Thursday, September 24 2020


Falling coffee price hits farmers

Update: October, 23/2015 - 15:41
Local farmers harvest coffee berries in Muong Ang District in the northern mountainous Dien Bien Province. — Photo

DIEN BIEN (VNS) — Many farmers in the northern mountainous Dien Bien Province's Muong Ang District are pleading for help as the price of coffee has fallen sharply following a bumper crop this year.

The coffee price has dropped from VND8,000 (US$0.35) to VND3,500 ($0.15) per kilogram, half the price recorded last year. Farmers will likely suffer losses of up to VND21 million ($933) per hectare, if the price does not rise.

Last year, the farmers suffered huge losses due to a sharp decline in coffee output.

Do Van Vui, a farmer in Muong Ang District's To Cang Village, said he was very worried as his 5ha coffee garden was ready to be harvested, but the price was dropping heavily.

Traders have offered to pay him VND3,500 per kilogram.

Nguyen Thi Tuoi, another farmer in the same village, said she had thought of hiring a truck to transport the coffee berries to the central region, but the highest price the traders had offered her was VND4,000 per kilogram.

"We have land lying idle for coffee cultivation, but if the situation does not improve, we don't think we will plant more coffee," she said.

Both Vui and Tuoi said there should be support policies for farmers as they have had to suffer losses in the past several years due to decline in both coffee output and prices.

Figures from Muong Ang District's People's Committee show that coffee is being cultivated on 3,350ha in the province.

Coffee is seen as a key plant that could improve the living standards of local farmers. The committee has set the goal of increasing the coffee cultivation area to 3,800ha by 2020.

Vice-Chairman of the committee Nguyen Huu Hiep said unstable coffee prices in recent years have failed to assure the income of local farmers.
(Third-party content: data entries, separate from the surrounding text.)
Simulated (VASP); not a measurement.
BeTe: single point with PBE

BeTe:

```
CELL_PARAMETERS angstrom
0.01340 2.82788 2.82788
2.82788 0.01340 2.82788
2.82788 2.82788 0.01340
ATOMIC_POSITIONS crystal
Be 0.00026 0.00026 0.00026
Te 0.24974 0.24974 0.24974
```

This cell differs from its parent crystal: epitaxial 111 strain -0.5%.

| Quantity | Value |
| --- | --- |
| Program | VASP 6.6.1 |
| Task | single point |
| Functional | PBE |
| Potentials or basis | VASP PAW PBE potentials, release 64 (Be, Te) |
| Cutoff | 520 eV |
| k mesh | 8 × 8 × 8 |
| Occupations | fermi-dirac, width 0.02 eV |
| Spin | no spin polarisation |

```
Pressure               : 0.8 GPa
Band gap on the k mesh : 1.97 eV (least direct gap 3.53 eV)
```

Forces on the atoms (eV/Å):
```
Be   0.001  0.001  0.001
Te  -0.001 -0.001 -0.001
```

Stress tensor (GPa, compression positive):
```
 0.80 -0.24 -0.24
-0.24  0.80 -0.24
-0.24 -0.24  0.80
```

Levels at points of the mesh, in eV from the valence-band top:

The committee has encouraged farmers to cultivate other crops to increase their income, but the situation has not improved much.

Hiep said the first priority was to promote the trademark of Muong Ang coffee to help increase its prices.

Currently, there are only three processing coffee businesses in the province, which consume a small amount of the coffee berries. Farmers mainly sell their coffee berries to traders.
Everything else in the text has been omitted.